RELEASE DATE: 29/06/2017
RUN TIME: 1HR 31MIN
Anne (Dylan Gelula, ‘Unbreakable Kimmy Schmidt’) has fallen in love – to Sasha (Brianna Hildebrand, ‘Deadpool’), a girl from her school. Anne manoeuvres her way into Sasha’s life, and they soon become close friends. When Anne tells her best friend Clifton (Mateo Arias, TV’s ‘Kickin’ It’) that she likes Sasha, he doesn’t take it well – partly because he’s always had a thing for Anne. The more Anne and Sasha grow closer and become more intimate, the more they risk their relationship being revealed to the entire school.
Gelula and Hildebrand have a great dynamic, with very natural performances and alluring charismas. What works best in the film is when they’re getting to know each other, and testing the water for each other’s limits. Hildebrand, in particular, has a brilliant presence on screen, proving to be a captivating new talent. It’s also great to see the ever-brilliant Pamela Adlon (TV’s ‘Californication’, ‘Better Things’ and ‘Bob’s Burgers’) as Anne’s mum, even if she is criminially underutilised.

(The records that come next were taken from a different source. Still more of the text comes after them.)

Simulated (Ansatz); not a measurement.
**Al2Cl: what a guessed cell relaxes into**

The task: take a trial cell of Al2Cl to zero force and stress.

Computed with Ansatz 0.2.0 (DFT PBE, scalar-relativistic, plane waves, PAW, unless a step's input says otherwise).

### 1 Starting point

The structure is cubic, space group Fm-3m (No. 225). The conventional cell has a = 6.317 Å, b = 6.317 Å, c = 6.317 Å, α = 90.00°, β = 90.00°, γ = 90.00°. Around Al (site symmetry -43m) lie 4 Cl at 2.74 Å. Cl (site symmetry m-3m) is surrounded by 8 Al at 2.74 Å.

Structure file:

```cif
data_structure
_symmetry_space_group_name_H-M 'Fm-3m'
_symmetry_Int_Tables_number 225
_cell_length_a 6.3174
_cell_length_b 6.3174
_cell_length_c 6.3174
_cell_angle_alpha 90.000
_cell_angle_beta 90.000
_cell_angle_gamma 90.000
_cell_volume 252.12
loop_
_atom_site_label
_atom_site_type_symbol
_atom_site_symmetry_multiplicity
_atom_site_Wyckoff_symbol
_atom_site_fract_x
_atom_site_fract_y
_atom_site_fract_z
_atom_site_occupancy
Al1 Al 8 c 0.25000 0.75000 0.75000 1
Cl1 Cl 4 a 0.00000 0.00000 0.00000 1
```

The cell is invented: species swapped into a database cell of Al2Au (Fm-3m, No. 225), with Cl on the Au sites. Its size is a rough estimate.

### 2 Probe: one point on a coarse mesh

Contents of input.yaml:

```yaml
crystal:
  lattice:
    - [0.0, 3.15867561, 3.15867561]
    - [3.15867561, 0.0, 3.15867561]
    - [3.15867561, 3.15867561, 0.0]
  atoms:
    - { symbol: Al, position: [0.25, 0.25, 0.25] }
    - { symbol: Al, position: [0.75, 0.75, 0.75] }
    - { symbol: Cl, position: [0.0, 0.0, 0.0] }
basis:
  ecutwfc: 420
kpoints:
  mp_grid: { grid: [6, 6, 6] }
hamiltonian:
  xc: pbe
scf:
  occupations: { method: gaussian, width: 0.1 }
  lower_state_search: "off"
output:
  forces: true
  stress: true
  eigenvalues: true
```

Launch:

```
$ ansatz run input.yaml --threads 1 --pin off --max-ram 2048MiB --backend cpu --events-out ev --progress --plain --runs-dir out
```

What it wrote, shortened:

What becomes problematic, however, is the second act of the film, when the script’s initial clarity is disturbed, and motives become unclear, leaving the talents of the two young leads to support the story. The movie’s middle sags substantially, with serious issues from awkward pacing and frequent stagnation. It also relies on often undeterminable flashbacks to get us through the story, many of which are unnecessary due to their predictability. For its 90 minute running time, 15 to 20 minutes could have easily been trimmed off to keep the film more engaging.
The second act of the film, when the script’s initial clarity is disturbed, and motives become unclear, leaves the talents of the two young leads to support the story.
Writer/director Kerem Sanga (‘The Young Kieslowski’, ‘Trigger Finger’) and cinematographer Ricardo Diaz were clearly working with a small budget, and the spectrum of shots range from beautiful slomo close-ups to breakneck handheld work. There are some unpalatable scenes in the school hall with Anne and her mum, with excessively blown-out backgrounds from exterior light. It’s definitely a mixed bag as far as satisfying cinematography goes.
Just when you’re unsure where it’s all going, ‘First Girl I Loved’ ends very suddenly. While it’s great to see LGBT characters portrayed in cinema, it’s disappointing that they should be represented by a film with such an unsatisfactory second half, and ultimately with nothing to say about the situations of the characters. What starts with such potential goes off the rails so quickly, and these characters we initially invest in soon dissolve into an unrecognisable disarray. If only the script had been more developed.